REPORTER: His world at night was underground. For 22 years, Marvin Franklin worked as a subway track worker. In the morning, he'd climb upstairs and go to class at the Art Students' League. All that he saw at night appeared on his canvases. Phyllis Ferguson works at the league and noticed Franklin around the halls about a decade ago. Not that he was easy to miss - standing about 6'4, with long black dreadlocks. Her father was a retired track worker, so she had that in common with Franklin. She refers to his paintings and sketches as "damn good."
FERGUSON: Marvin took notice of people and their expressions - we really don't look at each other on the trains, we're oblivious - but Marvin took notice of that.

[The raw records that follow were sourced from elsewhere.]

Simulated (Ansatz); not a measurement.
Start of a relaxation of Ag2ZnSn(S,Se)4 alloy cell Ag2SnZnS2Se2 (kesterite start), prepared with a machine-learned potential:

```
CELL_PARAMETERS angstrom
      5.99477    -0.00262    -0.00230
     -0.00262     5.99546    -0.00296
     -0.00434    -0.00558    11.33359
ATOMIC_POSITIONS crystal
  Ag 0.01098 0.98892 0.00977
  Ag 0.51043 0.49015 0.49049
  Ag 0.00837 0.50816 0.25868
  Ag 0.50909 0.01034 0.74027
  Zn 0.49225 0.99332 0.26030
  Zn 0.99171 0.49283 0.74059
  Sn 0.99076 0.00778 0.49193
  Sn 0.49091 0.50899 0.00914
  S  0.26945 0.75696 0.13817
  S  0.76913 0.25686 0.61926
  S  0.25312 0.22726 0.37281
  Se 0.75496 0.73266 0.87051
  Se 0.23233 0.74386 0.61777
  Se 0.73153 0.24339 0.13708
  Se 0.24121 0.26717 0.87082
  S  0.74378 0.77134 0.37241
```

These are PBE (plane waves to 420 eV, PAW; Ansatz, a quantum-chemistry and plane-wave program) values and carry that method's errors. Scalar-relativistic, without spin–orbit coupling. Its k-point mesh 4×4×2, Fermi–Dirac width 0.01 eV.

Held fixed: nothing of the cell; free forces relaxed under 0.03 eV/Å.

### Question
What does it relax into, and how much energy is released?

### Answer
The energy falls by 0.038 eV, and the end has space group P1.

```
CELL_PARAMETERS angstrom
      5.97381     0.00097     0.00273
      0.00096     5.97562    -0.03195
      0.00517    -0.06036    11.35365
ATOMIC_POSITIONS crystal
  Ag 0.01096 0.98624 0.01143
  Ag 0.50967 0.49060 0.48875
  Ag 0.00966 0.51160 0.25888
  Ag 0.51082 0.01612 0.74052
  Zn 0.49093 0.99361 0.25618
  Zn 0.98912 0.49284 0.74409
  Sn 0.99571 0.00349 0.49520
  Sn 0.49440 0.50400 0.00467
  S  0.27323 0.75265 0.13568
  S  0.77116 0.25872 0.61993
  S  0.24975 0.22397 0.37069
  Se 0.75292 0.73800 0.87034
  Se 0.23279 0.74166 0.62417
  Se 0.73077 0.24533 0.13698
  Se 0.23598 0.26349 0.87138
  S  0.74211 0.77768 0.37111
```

REPORTER: Ferguson was the last person at the Art Students League to talk to Franklin before he was hit and killed by a train last April at the Hoyt-Schermerhorn station. He had hoped to work only 3 more years before he retired. Franklin wanted to devote himself to his artwork and spend more time in the studio he had just built at his home in St. Albans, Queens. Fellow artist Sam Goodsill says he's lost a best friend and the city has lost an artist who was committed to making the invisible seen - every time he put a brush or a pencil in his hand
GOODSILL: One of my favorite ones is a guy sleeping on a bench on the subway, a homeless guy - he really got the essence of the person.
REPORTER: Donations from Marvin Franklin's art show will fund the Transit Union's Worker's Widows and Orphans Fund. For WNYC, I'm Kathleen Horan.
The president of the TWU, Roger Touissant, will speak at tonight's show. It will be on display in midtown until December 7th, then moves to the Transit Museum until the spring.